Final Blog/ Going forward with devotion and progress

Left: Taken outside Memorial Union’s construction site/ Right: “Forward” by Jean Pond Miner Coburn, Hammered copper with cast bronze base

Every single time I walk past the Memorial Union construction site I chuckle at all the promotional signage. The Wisconsin Idea needs a firm foundation. Okay, yes please. If you continue walking past the construction site and make your way into the Wisconsin Historical Society building you will be greeted by Jean Pond Miner Coburn’s sculpture Forward. Oh, the irony. It is only appropriate that I sit here writing my last blog post for our Scholar Activism class perched two floors above Miner’s sculpture. A plaque explains that Miner created Forward as:

“An allegory of devotion and progress, qualities she felt Wisconsin embodied.”

[Another interesting fact: the plaque states that Wisconsin women raised the necessary funds in 1893 for the creation of Miner’s sculpture. It was also women who later helped raise funds for the sculpture’s long-term preservation after it weathered many seasons outside the Wisconsin State Capitol building.]

So, how can we go forward with devotion and progress? How can we, as scholar-activists, carry this into tomorrow? Throughout the semester our class has been privileged to listen — first-hand — to the stories and the personal reflections from many trailblazing scholar-activists. We’ve been made privy to the trials and tribulations of their tightrope journeys as they navigate and negotiate the tensions inherent in the identity of scholar activists. All of their stories have challenged me to think critically about my positionality and beliefs as I patch together my own iterative scholar-activist identity. I’m leaving plenty of room for error, figuratively and literally. Above all, I have learned how to listen with more than just my ears. I have learned to listen more deeply and with greater patience when I deeply disagree with someone’s activist motivation or personal beliefs. I have learned to appreciate and welcome feeling uncomfortable, to embrace discomfort as a reminder to dissect and examine why I am feeling that way.

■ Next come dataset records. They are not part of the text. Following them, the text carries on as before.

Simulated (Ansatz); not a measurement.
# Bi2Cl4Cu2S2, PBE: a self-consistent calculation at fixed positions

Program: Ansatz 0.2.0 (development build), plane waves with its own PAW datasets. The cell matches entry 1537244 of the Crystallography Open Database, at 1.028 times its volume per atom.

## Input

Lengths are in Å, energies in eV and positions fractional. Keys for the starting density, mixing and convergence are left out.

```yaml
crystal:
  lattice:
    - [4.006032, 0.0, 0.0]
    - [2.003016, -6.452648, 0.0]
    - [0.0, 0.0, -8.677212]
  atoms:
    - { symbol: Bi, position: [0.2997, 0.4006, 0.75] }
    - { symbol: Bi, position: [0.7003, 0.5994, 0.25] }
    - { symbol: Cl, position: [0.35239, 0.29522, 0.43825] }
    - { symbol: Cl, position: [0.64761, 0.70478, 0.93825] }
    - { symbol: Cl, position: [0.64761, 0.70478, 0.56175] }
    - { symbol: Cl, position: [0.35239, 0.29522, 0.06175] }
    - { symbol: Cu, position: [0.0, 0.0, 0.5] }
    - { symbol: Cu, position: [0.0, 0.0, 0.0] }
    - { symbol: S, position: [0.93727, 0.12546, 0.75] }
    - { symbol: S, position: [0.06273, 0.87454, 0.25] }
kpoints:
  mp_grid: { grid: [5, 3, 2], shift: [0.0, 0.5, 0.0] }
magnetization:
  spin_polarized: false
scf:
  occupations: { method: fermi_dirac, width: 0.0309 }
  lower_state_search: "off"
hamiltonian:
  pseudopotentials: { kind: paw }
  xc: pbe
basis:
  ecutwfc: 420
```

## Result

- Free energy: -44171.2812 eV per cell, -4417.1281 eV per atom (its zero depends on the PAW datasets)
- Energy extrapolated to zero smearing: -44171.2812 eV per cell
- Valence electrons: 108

This week I was inspired by our two guests’ humility and candor. Brilliant and incisive, I was in awe of Stefanie DeLuca, associate professor of sociology at Johns Hopkins and Jessie Daniels, professor of public heath, sociology, critical psychology at CUNY. Something that stuck with me after class was how DeLuca first began by saying she has a passion for the active part of activism, encouraging us to get outside our comfort zones and ask questions of others (college that gorilla data!) but to also listen and observe. She wholeheartedly advised us to do so with open hearts and modest minds and to embrace empathetic discourse. In a complimentary vein, Jessie Daniels encouraged us to proactively reflect on the kind of difference we want to make in the world with our scholarship. Daniels explained that “it means re-thinking the kinds of questions you are asking with your research [and] which you audience you want to reach with it.” Yes, I can do just that.

To take it one step further, might we then agree with David S. Meyer’s notion that “useful scholarship comes from placing activist questions at the center of research projects” and that “we should try to answer critical questions where we are animated by a passionate concern for finding truth”? Meyers concludes his chapter “Scholarship That Might Matter” with this incredibly poignant thought, one that I thought encapsulates so much of what we have investigated and interrogated these last few months as a class:

“By opening that space for activists within the academy, we can afford them a place to reflect on their own efforts and make use of whatever scholarly wisdom is available, writing in language that is accessible to nonspecialists. We can benefit from an approach that treats academic research as a means to answer questions that are important outside the academy. If we do so, we can reasonably assume it will improve not only our scholarship, but also our citizenship” (p. 203–204).

To come full circle: I believe that if we remain fueled by devotion and progress, and open hearts and modest minds, we can then go forward with whatever assemblage of scholar-activism we pursue. So let’s open that space up and build a guest house.